Tuesday, October 24, 2006

. . . Remember Wacky Packs?

Stories I wrote today while I was supposed to be writing ads about my hometown ...
(I have to say, I do feel some bitterness about my hometown)

I wasn’t allowed to watch much TV. Mother said it wasn’t realistic.
But she couldn’t stop my radio listening, and I had an aural memory for songs, and was fascinated by some things: Revlon told me "The world is your pearl!"
I couldn’t wait to get there.
Another time I saw a billboard that said "Living Well is the Best Revenge." There was a Crown Royal bottle.
"Thank you, Crown Royal, I’ll keep that under my hat!" I thought to myself.
And so I waited, for a time when I was no longer a child, and could apply my own actions to my own benefit.

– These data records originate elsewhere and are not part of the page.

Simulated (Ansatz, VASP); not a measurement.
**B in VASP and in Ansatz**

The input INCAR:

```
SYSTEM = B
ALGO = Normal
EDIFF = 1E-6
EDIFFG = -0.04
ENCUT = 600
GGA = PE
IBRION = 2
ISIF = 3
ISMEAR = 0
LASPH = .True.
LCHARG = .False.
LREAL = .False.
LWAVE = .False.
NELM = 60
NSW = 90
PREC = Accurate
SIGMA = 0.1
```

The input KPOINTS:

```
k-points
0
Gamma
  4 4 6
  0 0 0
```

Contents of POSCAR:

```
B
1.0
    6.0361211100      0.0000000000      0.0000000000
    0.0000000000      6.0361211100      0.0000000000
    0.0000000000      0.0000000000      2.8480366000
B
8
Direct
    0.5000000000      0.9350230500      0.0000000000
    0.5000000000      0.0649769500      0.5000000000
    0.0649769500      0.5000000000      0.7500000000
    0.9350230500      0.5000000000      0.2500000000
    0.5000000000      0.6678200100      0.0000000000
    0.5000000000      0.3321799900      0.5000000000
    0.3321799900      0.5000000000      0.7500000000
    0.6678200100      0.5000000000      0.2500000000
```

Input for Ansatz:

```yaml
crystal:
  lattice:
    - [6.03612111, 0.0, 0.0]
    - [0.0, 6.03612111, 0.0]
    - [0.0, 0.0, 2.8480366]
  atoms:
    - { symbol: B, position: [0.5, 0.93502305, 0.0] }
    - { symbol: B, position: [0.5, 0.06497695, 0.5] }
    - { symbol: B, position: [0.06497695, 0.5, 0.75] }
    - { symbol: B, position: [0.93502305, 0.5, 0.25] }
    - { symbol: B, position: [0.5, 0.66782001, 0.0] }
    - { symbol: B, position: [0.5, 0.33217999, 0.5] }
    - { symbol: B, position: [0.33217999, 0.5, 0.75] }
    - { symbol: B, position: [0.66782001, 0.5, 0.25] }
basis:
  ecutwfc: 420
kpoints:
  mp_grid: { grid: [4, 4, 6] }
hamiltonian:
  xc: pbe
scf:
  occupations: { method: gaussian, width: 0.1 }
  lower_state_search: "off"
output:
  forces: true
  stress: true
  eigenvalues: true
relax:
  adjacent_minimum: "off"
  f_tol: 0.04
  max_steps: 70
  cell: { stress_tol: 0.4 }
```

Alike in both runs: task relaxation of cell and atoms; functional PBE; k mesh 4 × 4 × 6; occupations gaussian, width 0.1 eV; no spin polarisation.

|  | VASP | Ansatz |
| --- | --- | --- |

The only magazines we subscribed to were Reader’s Digest and Pennsylvania Game News, which came with my dad’s hunting license. I memorized the stories month to month.
On Sundays, sometimes, the Sunday Philadelphia Inquirer landed at the bottom of our driveway. It was a five-pound package of absolute exotica. Rolled tightly, it could burn in the fireplace for half an hour, but unfurled, it burns in my mind even today.
Drawings of glamorous ladies in giant hats and tall shoes, for Wanamaker’s Department Store. Pictures of tall buildings and bridges and makeup counters at Strawbridge and Clothier’s.
What a word, "Clothier’s!"
I kept some colored pages from the Parade magazine under the rug, until my mother found them.


I never had any heroes. "Aw, he’s nothing special," is what I heard if I ever expressed admiration for anyone. We didn’t follow any sports. We didn’t collect baseball cards.
But there was this kind of card we collected, when we could get them. They were Topp’s "Wacky Packs." They were spoofs on ads, product names and packaging, and they were hilarious. "Log Cave-In Syrup," "Head and Boulders," "Vicejoy," "Chock full O Bolts." There were a lot of things we couldn’t laugh about in our lives, but we could laugh at these!
Har har har! No one could tell if I was laughing with admiration because I thought it was clever or laughing with derision.
I could make up all the clever things I wanted, and as long as there was the requisite derision, it was accepted.

Monday, October 16, 2006

about The Illusionist

I dismissed the flashback solution the inspector was thinking at the train station as wishful thinking for a man he did truly admire.

I had a hard time believing, when he finally did his second investigation of the stall, that it was the inspector's first inkling that the prince could be so corrupt -- there was a look on his face, not so obvious as the look at the station -- of sudden recognition/an overthrow of his previously-held view of the prince. At one point Eisenheim asks the inspector, "Are you totally corrupt?" and the look on the inspector's face seems to indicate no knowledge of the accusations that have been made against Leopold over time.

Actually, I had a hard time believing the inspector would have any business walking out the front gate of the presumed palace (where he was handed the folio on the Orange Tree trick) in business attire after the prince's suicide; I didn't think his career would survive his change of mind. Giamatti's inspector had a guileless demeanor unlikely for an inspector, yet he wasn't bumbling; he was kind of an anti-Clouseau, or, a reverse Clouseau.
I liked the themes of power, the follies of challenging power with nothing to gain but exposure of the truth, AND of blindly going along, the endurance of love.